# How do I handle measurement error in sparse data?

Under-educated non-statistician seeks short-term relationship for very one-sided benefit.

System in question involves rocks and physical properties. Modelling bits of the earth typically means few real measurements compared to volume of model. Many estimates are required, and I have NO IDEA how to handle the statement of uncertainties. For illustration let's say the process flow of modelling is 'measure small sample of rocks: get property X (via mean of measurements)', then 'use X in simple model to determine Y'. E.g., Y = mX + b. If I have 20 rocks that I measure, and get a mean for property X, how do I show its uncertainty to start with, and then how do I propagate that through in my calculation of Y (assuming the uncertainty around m is insignificant in comparison)?

I've looked at my data graphically, and they seem to have mostly Gaussian shape. E.g. this is a plot of the kernel densities of property X: Some skew and bumpiness evident, possibly affected by small sample size. OK so there's a fairly large spread of values for some of the rock types, but in essence we deal with large volumes, and have to idealise our models quite a bit, so tails like you see on the yellow curve far left, while real, are not going to be explored in our numerical simulations. I was once told by an older pro that if my model can explain about 85% of observations then I should buy champagne.

This: Estimating error from repeated measurements seems to be a similar question, but I don't even really understand the accepted answer. Std dev/sqrt(n) is the 'standard error'?

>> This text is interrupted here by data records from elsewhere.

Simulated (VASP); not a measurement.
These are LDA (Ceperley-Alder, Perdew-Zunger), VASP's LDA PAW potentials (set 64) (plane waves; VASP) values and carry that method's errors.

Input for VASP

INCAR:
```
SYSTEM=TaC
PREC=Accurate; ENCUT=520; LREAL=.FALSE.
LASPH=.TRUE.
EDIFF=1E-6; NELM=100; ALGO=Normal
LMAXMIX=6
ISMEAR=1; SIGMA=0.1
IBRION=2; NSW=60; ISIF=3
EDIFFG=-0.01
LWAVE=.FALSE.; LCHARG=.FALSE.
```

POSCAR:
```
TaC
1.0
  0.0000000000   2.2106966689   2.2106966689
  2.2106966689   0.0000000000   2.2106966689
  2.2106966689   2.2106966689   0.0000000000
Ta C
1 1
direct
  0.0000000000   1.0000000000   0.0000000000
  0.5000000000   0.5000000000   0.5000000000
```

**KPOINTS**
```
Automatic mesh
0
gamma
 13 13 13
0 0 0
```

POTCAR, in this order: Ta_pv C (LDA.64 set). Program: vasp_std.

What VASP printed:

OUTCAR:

• What is Y in your circumstance? Another process measured (with error?) at the same sample location in space? Off hand your description sounds more appropriate for errors in variables models than the linked question you provided. – Andy W Apr 20 '12 at 15:41
• @AndyW Yes, that's correct, Y is another measured variable, however its uncertainty is minor, insignificant compared to that of X. (thanks for putting the image back in) – a different ben Apr 21 '12 at 2:08
• I think I should delete this question - it's far too vague. Comments? – a different ben Apr 22 '12 at 12:26
• It is just a difficult topic (perhaps too large in scope to easily answer on this site). In my experience it is more common for people to ignore such error than to deal with it. Slightly different context (error is from interpolation, not admitting initial measurement error), but here are two papers I am familiar with (Anselin & Lozano-Gracia, 2009; Foster et al., 2012) that may be of interest. – Andy W Apr 22 '12 at 12:48
• As far as deleting the question, it is more typical for community norms to not delete the question. Potential options are leave it and hope someone answers it, edit to refine the question scope, and/or answer the question yourself when you find your solution. – Andy W Apr 22 '12 at 12:50

Your problem has actually got two main parts.

The first is related to the statistics. You will need to assess the data in light of your knowledge of the system and the option to match different distributions to confirm the kind of data you have is a good first step. Once you have a good model you can then begin to make calls as to how best to analyse - i.e. can you get away with normal distribution type analysis e.g. using a simple mean or do you need to use median or is the distribution indicating that there are more underlying complexities.

This brings us to the second point - probably more in my area of expertise - this is whether you have sufficient sample. I am not referring to the statistical context (sort of) of a sample but actually the geological/metallurgical assessment of a mineral representative sample. As a metallurgist/mineral processing engineer, this is typically a bigger challenge than the statistics. If you haven't managed to get the right kind of sample you might as well halt!

To confirm that you have a sample of relevance, you would need to consider things sampling practice for your commodity. For example, if you are looking to understand the particle density distribution for an orebody you would need a LOT of sample to begin to represent the whole. I suspect that since you are looking at particles, you are more likely trying to understand the density of discrete minerals, Probably in an insitu context - but this is probably not the forum to go into detail about that! I can recommend jumping on the LinkedIn forum on sampling orebodies if you want more in this area.

For those not familiar with mineralogy, the issue at heart is that particle analysis does not allow the selection of discrete populations. This means that there is a lot of confounding of the data by associated minerals and the choice about where to get the sample.

Hope this helps.

Mark

As mentioned in the comments, the question is a bit vague so it is hard to make sure I actually answer it.

If your property X is the mean of twenty measurements, then you can compute a standard deviation from that sample, say σ. If you believe that measurements are independent, the standard deviation of X is σ / √20.

Then the question is whether m is a constant or if you actually want to estimate it from your data. If it is a constant, then the standard deviation of Y is m σ / √20. If you actually have a regression problem, like trying to fit m and b and then use that model to predict Y from X, it is probably better to use all your data points (no averaging). Then the variation is much larger and will depend on the value of X. If X is Gaussian you can look up the formula from Wikipedia at the paragraph "Normality assumption".

To my knowledge there is no general method to propagate uncertainty, which means you'll have to work your way through each problem. To convince you I will use a pathological case. If X has a uniform distribution between 0 and 1 (variance 1/12), then tan(π(X - 1/2)) has a Cauchy distribution and thus an infinite variance.